(Diclaimer: I'm far from an expert in this area, but in my PhD coursework I took a computational linguistics course and a stats for linguistics course.)
This seems like a case of a single categorical dependent variable. For this we used a Pearson chi-squared test to see if distribution differs from what is expected. This requires you to have an expectation. If you don't have one to start out with, equal distribution (or null hypothesis) is a good place to start.
Hypothesis #1 - Equal distribution
So let's hypothesize that these three orthographic forms are in free variation and we have no reason to assume any of them is more likely than the other. So we expect each variant form to account for 1/3 of all occurrences. It's easy to calculate the significance in R (with RStudio).
For firefighter:
> FFs = c(3349, 336, 1338) # the observed distribution
> names(FFs)<-c("firefighter", "fire-fighter", "fire fighter") # add labels
> chisq.test(FFs, p=c(1/3, 1/3, 1/3)) # expecting equal distribution
Chi-squared test for given probabilities
data: FFs
X-squared = 2812.3, df = 2, p-value < 2.2e-16
And for fireplace:
> FPs = c(12133, 95, 1369)
> names(FPs)<-c("fireplace", "fire-place", "fire place")
> chisq.test(FPs, p=c(1/3, 1/3, 1/3))
Chi-squared test for given probabilities
data: FPs
X-squared = 19298, df = 2, p-value < 2.2e-16
These are huge effects. This data has 2 degrees of freedom (df = the number of categories - 1) and so a chi-squared score above 4.605 has statistical significance. A score of 13.8 has a p-value of 0.001. So this is huge.
But this was a very simplified test, and to really get at this problem, you'd probably want to take a more nuanced approach. You could collect data on several compounds that have hyphenated and spaced variations and look at the overall distribution to get a more realistic set of expected values (the p=c(x,y,z)
argument in the function).
Hypothesis #2 - Distributed similarly to fireplace, fire-place, fire place
As a one-step-forward example, we could use the distribution of fireplace terms as our expected distribution for firefighter.

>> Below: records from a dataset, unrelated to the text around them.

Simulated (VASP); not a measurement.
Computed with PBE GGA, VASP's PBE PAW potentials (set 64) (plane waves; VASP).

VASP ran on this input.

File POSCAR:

> FFs.exp<-c(FPs/sum(FPs)) # this takes the count of each fireplace variant and divides it by the total number of occurrences
> chisq.test(FFs, p=FFs.exp)
Chi-squared test for given probabilities
data: FFs
X-squared = 4236.1, df = 2, p-value < 2.2e-16
So here too, the difference in distribution of the three variants is incredibly significant. What this test doesn't tell you is which form is marked. For that, you only need look at the raw frequencies compared to the expected frequencies.
> FFs
firefighter fire-fighter fire fighter
3349 336 1338
> c(sum(FFs)*FFs.exp)
fireplace fire-place fire place
4482.16952 35.09487 505.73560
Here the hyphenated and spaced forms are more frequent than expected. So what this test is showing us is that the hyphenated and spaced forms are much less marked for firefighter than comparable forms for fireplace are.
Note about R
I realize this is a lot of code, and if you're not used to working with R, it's not the most intuitive programming language to read. But Stefan TH. Gries has two good books on linguistics with R if you're interested: Quantitative Corpus Linguistics with R and Statistics for Linguistics with R.
There are a lot of good Python resources out there too, if you'd like to work with a more human-readable programming language. But for statistics, R is really the best.